Cross-compilers do not exist (well, not *really*) for Java to C for several reasons. The biggest reason the the way that each language handles memory. I have used both, so I can tell you from experience.
C has two types of in-memory data:
- Pre-defined variables
- Dynamically allocated memory from the "heap".
"Heap" is a large amount of memory that is created when a program in loaded into "active space". In essense, every C program runs in a "virtual machine" created when you run it. C programs often "dynamically allocate" more memory as it needs it. But the original programmer had to be very careful about cleaning up after memory it allocated -- free it when no longer in use. Also, C programs can overwrite its own "non dynamic" variables because C does not have any mechanisms to "stop at defined size".
In short, C is a world of landmines, especially concerning memory.

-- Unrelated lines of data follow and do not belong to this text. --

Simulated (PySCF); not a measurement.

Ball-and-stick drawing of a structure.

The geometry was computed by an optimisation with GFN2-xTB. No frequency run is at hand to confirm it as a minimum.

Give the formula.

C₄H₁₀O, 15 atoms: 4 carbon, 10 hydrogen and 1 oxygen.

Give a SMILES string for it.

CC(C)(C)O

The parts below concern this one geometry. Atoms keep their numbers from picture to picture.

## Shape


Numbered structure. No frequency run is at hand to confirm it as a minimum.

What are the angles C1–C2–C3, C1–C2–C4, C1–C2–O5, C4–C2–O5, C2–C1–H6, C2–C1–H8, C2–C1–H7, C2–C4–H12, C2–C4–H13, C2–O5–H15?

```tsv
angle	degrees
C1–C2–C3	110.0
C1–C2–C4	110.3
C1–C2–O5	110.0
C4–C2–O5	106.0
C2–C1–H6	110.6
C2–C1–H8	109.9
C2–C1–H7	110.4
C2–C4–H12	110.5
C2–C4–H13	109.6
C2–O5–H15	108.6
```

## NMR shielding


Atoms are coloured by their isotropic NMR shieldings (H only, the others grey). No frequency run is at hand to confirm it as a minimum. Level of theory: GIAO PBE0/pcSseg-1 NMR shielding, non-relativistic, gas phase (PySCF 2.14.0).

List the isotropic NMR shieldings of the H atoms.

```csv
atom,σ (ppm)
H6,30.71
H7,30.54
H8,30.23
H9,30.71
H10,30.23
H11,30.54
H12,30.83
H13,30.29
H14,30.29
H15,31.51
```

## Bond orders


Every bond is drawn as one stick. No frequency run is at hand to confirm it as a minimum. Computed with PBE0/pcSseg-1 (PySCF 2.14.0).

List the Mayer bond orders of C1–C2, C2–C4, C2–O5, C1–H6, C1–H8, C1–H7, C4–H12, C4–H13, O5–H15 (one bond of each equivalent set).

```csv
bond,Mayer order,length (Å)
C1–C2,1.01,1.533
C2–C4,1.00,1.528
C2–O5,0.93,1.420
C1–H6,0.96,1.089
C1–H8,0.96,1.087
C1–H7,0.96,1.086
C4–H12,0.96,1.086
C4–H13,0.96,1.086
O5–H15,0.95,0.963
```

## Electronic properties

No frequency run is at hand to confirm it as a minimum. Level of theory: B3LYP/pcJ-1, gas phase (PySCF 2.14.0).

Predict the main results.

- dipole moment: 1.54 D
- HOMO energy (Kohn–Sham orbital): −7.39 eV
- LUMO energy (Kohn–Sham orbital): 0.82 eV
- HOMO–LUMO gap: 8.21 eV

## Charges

Java was supposed to fix that.
The JVM is a world that manages its own memory. It has several advantages over C:
- Memory for every variable comes off the "heap"
- Memory for variables that have no more "references to them" are eliminated (called "garbage collection")
- The sizes of all variables are known all along, so no variables can be ovewritten.
Java was also created to always use the same "low-level code". Whether it runs on Windows, Mac, Linux the "program" can be the same and the JVM handles the translation into the "machine-level" code reauired to run.
C code *MUST* be in the machine-specific code that each specific class of CPU knows. PowerPC is the prime example: PPC apps are compiled for a chipset that no longr is made, so a "virtual machine" (Rosetta) is required to execute it.
There is no good way to bridge that gap between "manually managed memory and machine-specific pre-compiled instructions" and "JVM with commonly-used intermediate language codes".
Sorry.
If you did start to learn to re-write in C, you have a fairly steep leraning curve.